Researchers have found that the primordial pebbles rapidly melded into the cores of gas giants such as Jupiter and Saturn.
Earlier theories had suggested that building a giant planet required a stately agglomeration of much-bigger chunks, each about a kilometre across.
But scientists found it difficult to explain how this process could have finished in just a few million years, before the disk of dust around the Sun dissipated.
The pebble-accretion idea, put forth in 2012 by Michiel Lambrechts and Anders Johansen of Lund University in Sweden, seemed to solve this problem, 'Nature' reported.
It was able to explain how a planetary core could form rapidly, as friction with gas in the disk would have slowed pebbles enough for them to be accreted onto an embryonic planet.
However, simulations that tested the theory generated hundreds of Earth-sized objects flying around the Sun, rather than the handful of larger objects - roughly ten times the size of Earth - that are thought to have formed the cores of the giant planets.
Lead author Harold Levison, a planetary scientist at the Southwest Research Institute in Boulder, Colorado, fixed that problem by allowing more time for the pebbles to develop into planetary cores.

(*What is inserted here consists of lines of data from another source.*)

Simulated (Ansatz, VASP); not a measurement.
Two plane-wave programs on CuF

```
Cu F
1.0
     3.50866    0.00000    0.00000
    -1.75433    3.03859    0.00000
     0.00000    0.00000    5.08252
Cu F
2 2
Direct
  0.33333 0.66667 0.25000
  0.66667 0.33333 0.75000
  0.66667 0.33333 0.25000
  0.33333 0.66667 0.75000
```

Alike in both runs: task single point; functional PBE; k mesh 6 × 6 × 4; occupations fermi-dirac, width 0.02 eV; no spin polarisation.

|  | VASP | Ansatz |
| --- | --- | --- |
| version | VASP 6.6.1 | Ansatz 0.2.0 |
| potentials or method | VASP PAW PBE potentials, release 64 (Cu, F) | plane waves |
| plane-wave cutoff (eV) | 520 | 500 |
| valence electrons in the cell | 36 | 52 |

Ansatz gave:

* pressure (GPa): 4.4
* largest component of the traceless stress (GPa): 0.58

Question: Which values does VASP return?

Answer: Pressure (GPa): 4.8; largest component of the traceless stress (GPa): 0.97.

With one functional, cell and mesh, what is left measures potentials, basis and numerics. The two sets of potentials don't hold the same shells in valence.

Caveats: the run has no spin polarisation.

"We're doing simulations that actually allow the growing planetesimals to interact and collide with each other," said co-author Katherine Kretke, an astronomer at the Southwest Research Institute.
The researchers found that embryonic planets that were only slightly larger than their neighbours tended to bully the others out of the disk.
Depending on the starting conditions, the team's simulations generally yielded between one and four gas-giant planets, similar to Jupiter, Saturn, Uranus and Neptune.
Their existence and positions from the Sun align well with another leading theory of planetary formation, the Nice model, which describes how the gas-giant planets began to interact with each other once they had grown to full size.